Last Updated: 3rd March 2025
One of the most efficient methods to identify and eliminate duplicate rows in an SQL Server table is by utilizing the CTE (Common Table Expression). In this guide, I'll demonstrate how to leverage CTE to quickly and effectively remove duplicate rows from your SQL Server database.Why Duplicate Rows Are Problematic?
Duplicate rows in tables can lead to data inconsistencies, posing challenges for DBAs and developers. By following this simple method, you can ensure your database remains accurate and reliable.
Why Database Design Matters: Preventing Duplicate Records
Technically, a table should never accept duplicate records to begin with. Ensuring data integrity is a fundamental responsibility of a Database Administrator (DBA). By carefully designing the database and its objects, DBAs can prevent duplicates and other data inconsistencies from arising.
Now let us assume, we have found duplicates in our tables and we need to eliminate them. The process begins with identifying duplicate records using the ROW_NUMBER() function. Once duplicates are traced, CTE makes it straightforward to remove them.
ROW_NUMBER() function
The ROW_NUMBER() function in SQL Server is used to assign a unique sequential integer to rows within a result set. This numbering starts at 1 and increments by 1 for each subsequent row. It is particularly useful for identifying duplicates, implementing pagination, or ordering results in a specific manner.
Ok, now let's see how we can find duplicates in a table.
First, create a table and add a few rows, particularly a set of duplicate rows. I have highlighted the two rows that are repeated.
CREATE TABLE dbo.Employee (EmpID INT NOT NULL , EmpName VARCHAR(50) NOT NULL, Designation VARCHAR(50) NULL )
Now add rows to the newly created table Employee. Now let us assume, I accidently inserted two similar set of records for the employee name MIKE PEARL. (Second and Fifth rows)
INSERT INTO Employee (EmpID, EmpName, Designation) VALUES (1, 'GORDEN', 'LAB ASSISTANT'), (2, 'MIKE PEARL', 'SENIOR ACCOUNTANT'), (3, 'ARUN', 'SR. PROGRAMMER'), (4, 'DAVID', 'ACCOUNTANT'), (5, 'MIKE PEARL', 'SENIOR ACCOUNTANT');
Note: You can use this sample database to test various functions at the front end as well as at the database level. This will save you some time.
Find Duplicate Rows using ROW_NUMBER()
Syntax
ROW_NUMBER () OVER ( [ <partition_by_clause> ] <order_by_clause> )
SELECT EmpName, ROW_NUMBER() OVER ( PARTITION BY EmpName ORDER BY EmpID ) RowNumber FROM dbo.Employee
The PARTITION BY option is optional, you may or may not use it, but in this scenario, we need it.
Result:
As you can see, the method has returned two rows for Employee MIKE PEARL, RowNumber 1 and 2. The second value with the result 2 is clearly the duplicate value, which I have inserted accidently (or whatever reason).

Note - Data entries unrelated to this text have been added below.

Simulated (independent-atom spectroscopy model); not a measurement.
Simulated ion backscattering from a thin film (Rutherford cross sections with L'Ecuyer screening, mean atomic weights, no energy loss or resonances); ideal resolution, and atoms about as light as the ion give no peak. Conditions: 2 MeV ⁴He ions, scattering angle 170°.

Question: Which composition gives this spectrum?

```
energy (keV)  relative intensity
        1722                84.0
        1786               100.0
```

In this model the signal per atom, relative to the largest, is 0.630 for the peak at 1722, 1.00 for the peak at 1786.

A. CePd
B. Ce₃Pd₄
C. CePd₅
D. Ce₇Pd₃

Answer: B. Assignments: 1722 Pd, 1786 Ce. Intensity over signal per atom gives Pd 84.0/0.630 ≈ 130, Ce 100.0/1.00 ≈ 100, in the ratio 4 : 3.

Ok. We found the duplicate rows. The next step is to eliminate the duplicate that has a value greater than one.
Remove Duplicate Rows using CTE
With SQL Server 2005, Microsoft has introduced a tool called the Common Table Expression (CTE).
I have read a beautiful article on Code Project about CTE and I would recommend you to read this in full to get a better understanding about CTE and its usage.
The CTE in our example query will hold the record set (rows) retuned by the query using ROW_NUMBER() method.
;WITH CTE AS ( SELECT EmpName, ROW_NUMBER() OVER ( PARTITION BY EmpName ORDER BY EmpID ) RowNumber FROM dbo.Employee ) SELECT *FROM CTE WHERE RowNumber > 1
Result:
The image above shows how the row, which I'll remove, looks like. Now let's remove the row. Instead of SELECT we will use the DELETE command to finish it off.
;WITH CTE AS ( SELECT EmpName, ROW_NUMBER() OVER ( PARTITION BY EmpName ORDER BY EmpID ) RowNumber FROM dbo.Employee ) DELETE FROM CTE WHERE RowNumber > 1
This procedure can swiftly remove thousands of rows, showcasing true efficiency. To test this, repeatedly add five rows until the table contains thousands of rows.
In summary, this article has provided a comprehensive guide on how to find and remove duplicate rows in a table. Despite the extensive details, the solution can be broken down into three main steps.
• Identifying Duplicate Rows: Using the ROW_NUMBER function to trace duplicates.
• Viewing Duplicates: Utilizing Common Table Expressions (CTE) to view the dataset with duplicate rows.
• Removing Duplicates: Applying both functions to efficiently remove the duplicate rows.